Sales losses are always an important factor in e-commerce. However, the issue of online fraud fraud and the resulting difficulties and losses are not the only problem here: because an overly restrictive risk management and the risk rules connected to it can create considerable losses and put many customers off – because they’re wrongly classified as fraudsters.
Companies therefore face the enormous difficulty of striking the right balance between not putting their own turnover at risk and nonetheless effectively keeping fraudsters away.
Let’s examine this problem more closely.
The risk rules in e-commerce: fine-tuning is the decisive factor
At first sight, it is of course tremendously important for companies to ban fraudsters from one’s own online shop and to give them no opportunity for fraud. However, for this to work and for the vast majority of fraud attempts to actually be prevented, the company’s risk rules have to be designed so strictly that this can lead to other problems.
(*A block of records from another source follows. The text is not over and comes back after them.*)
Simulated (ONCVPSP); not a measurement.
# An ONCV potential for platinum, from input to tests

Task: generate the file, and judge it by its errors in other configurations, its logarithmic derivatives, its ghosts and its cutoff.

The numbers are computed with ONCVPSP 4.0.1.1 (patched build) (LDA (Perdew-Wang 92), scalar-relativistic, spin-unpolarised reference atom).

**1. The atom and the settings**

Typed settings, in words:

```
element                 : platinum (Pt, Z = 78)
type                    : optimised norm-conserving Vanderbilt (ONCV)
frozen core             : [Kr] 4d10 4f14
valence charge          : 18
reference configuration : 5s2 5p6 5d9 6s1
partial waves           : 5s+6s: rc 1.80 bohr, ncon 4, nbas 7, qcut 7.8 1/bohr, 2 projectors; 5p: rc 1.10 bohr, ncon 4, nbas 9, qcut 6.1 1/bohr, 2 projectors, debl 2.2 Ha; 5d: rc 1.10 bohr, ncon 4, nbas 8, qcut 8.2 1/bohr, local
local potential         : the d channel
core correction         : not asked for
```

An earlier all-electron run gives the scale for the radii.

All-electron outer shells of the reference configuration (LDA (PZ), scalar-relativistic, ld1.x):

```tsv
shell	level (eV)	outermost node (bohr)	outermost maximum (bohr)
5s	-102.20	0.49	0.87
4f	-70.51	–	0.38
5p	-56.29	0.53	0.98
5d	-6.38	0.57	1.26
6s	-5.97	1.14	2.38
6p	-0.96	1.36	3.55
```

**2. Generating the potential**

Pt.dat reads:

Thus, precise fine-tuning plays a decisive role in risk management. Only those who carry out an exact assessment of the risks and find the right approach will benefit from minimised sales losses in the long run. Let’s just take a closer look at both extremes of designing the rules, in order to be able to assess the effects in detail.
Overly lax rules – overly high fraud rates
If the risk solution installed by your company is configured in too lax a way, the result will be a markedly higher incidence of fraud crimes. This usually makes itself felt through a dramatically increase in the number of chargebacks and a large number of unpaid-for goods.
This effect is intensified still further as these overly lax risk rules are also known to the fraudsters, allowing them to absolutely loot your e-commerce business. This results in continual losses, which make themselves felt in (among other things) the assessment of your company by payment service providers, who will now place your online shop in a higher risk category, due to which more customers are basically turned down by the banks. It can take several months to get out of that less favourable risk category again.
So, if the risk rules are designed and implemented too weakly, you will have huge sales losses and a considerable loss of reputation to fear.
Overly strict rules: putting good customers off
However, overly strict risk rules are not a cure-all remedy either. Although it’s true that the measurable sales losses due to fraud are markedly reduced through these measures, you have other problems to contend with. Thus, you can now for example only offer your customers very few, limited payment options and must subject each customer to a comprehensive, exceptionally thorough check before the order.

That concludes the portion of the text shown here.